Format Hybrids: the worst of both worlds?

HYBRIDS: THE WORST OF BOTH WORLDS?


Fancy a drop of hoisin sauce in your coffee? A parfum blending the delicacy of jasmine with the jagged bite of diesel oil? A Swiss valley dotted with cows, edelweiss and burnt-out cars? If you, so probably like a mixed-genre, or hybrid, format. If not — like FRAPA friend, supporter and Format Doctor Justin Scroggie — you probably really, really don’t…


Like Dr Frankenstein, creatives love to mash things up. At every industry event, I sit in an auditorium and sigh as people around me react to the latest grabby concept for a mixed-genre format. And I know that few, if any, of these stitched-together monsters will still be breathing by the next market.


Here’s the bad news.


There are three sets of people who don’t like hybrids: viewers, advertisers and buyers.


Viewers don’t just watch TV. They watch the TV they feel like watching. And faced with terabytes of programming, they generally base their choices on familiar faces, themes — and genres. Just look at how other retailers present their products. Bookshops, both real and digital, are surgically divided by genre: fiction, history, biography, sport, travel… Fiction is shelved by sub-genre: crime, romance, fantasy. There is no shelf for romantic sci-fi. Not because no one has written any, but because no one knows how to sell it, or who to sell it to.


The same applies to vast majority of movies produced.


It’s not that viewers always shy away from the new. They just sense that clearly defined genres are more likely to deliver the experience they want, and therefore to satisfy them. And they are usually right.


If viewers are conservative, advertisers are worse. They want to sell specific products to specific people. TV is aimed at a mass audience, making it a crude tool for targeted selling. So ad buyers need the shows around their commercials to appeal to as distinct an audience as possible. Which is a problem when your format is a saggy mess of a show whose genre would be a challenge anyone to define.


And then there are the buyers. Broadcasters come to content markets with slots to fill and a limited budget with which to fill them. By slot, I mean a set time in a linear schedule or a picture in a digital-first catalogue. Either way, the hardest show for a broadcaster to place is a hybrid.
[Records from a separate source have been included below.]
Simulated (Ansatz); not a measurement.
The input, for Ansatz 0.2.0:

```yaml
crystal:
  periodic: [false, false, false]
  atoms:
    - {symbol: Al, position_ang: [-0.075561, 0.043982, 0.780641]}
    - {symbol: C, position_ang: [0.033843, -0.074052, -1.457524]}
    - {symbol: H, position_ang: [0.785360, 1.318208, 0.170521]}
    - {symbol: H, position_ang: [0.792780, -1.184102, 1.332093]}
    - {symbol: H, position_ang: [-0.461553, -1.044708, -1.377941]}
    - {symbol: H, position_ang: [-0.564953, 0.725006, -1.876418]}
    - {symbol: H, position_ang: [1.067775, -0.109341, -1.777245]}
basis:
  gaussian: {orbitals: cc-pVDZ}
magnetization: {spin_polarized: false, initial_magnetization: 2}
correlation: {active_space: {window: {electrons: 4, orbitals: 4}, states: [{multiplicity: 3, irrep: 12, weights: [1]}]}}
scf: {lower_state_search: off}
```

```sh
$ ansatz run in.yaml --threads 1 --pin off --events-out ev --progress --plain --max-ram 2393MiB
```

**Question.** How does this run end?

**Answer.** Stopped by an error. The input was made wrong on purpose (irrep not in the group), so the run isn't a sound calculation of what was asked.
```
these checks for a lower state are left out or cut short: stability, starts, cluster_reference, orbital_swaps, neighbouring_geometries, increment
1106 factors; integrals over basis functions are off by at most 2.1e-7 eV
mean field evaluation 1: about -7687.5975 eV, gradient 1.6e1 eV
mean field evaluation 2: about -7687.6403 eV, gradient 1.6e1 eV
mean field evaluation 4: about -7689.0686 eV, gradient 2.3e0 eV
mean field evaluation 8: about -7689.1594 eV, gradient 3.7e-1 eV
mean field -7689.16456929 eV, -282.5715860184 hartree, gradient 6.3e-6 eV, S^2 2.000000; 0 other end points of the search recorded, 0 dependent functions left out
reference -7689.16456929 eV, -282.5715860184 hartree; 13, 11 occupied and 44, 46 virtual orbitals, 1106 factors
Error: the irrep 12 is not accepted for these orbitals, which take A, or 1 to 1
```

Take Channel 4 UK’s format Quizness, which is billed as a ‘comedy game show’. Red flag. Is it a comedy? Or a game show? The channel insisted the prodco deliver both — and, by God, they tried. They really did. But writing questions that are funny, playalong and worth serious cash isn’t easy. Tasking a comedian host to appeal to comedy and quiz fans simultaneously is nigh impossible. You can’t just paper over the cracks with cracks.


And then they had to figure out where to put it. On Channel 4, quizzes are in the afternoons. Comedy is on Friday nights. So where do you put Quizness? In the end they put it on Friday night, where quizzers couldn’t find it and comedy lovers didn’t think it was funny enough.


The underlying problem is narrative.


Comedy and quizzes tell stories in different ways. A knock-knock joke and a multiple-choice question may both get a laugh if well crafted. But the way each narrative unfolds to deliver a punchline is not the same. This is where hybrids go wrong, because while the mashed-up idea grabs attention, the competing narratives can rarely be blended, either in production or in post.


I once worked on a format for pay-TV channel HGTV, which is dedicated to home improvement and real estate. However, HGTV had noted the success of a show called Till Debt Us Do Part and wanted to replicate its heart-ache-and-resolution narrative for their make-over-loving viewers. Now, get-out-of-debt formats don’t traditionally involve renovation and any real estate featured is generally being repossessed. Still, they tasked the prodco to stitch them together. The result would have made Dr Frankenstein proud.


I won’t go into detail. I will only say that, in most episodes, having forced the hapless couple to accept they were in an eye-watering level of debt, the solution offered by the ‘expert’ was to make over their kitchen. At their own expense.


In conclusion: don’t be tempted by hybrids. Yes, I know the concepts are grabby and, of course, ,there are a few noisy exceptions to the rule. But for the most part, producers can’t actually make them, viewers don’t understand them, advertisers can’t predict who will watch them, and broadcasters don’t know where to put them.


Right. I’m off to heat up a jellybean-con-carne.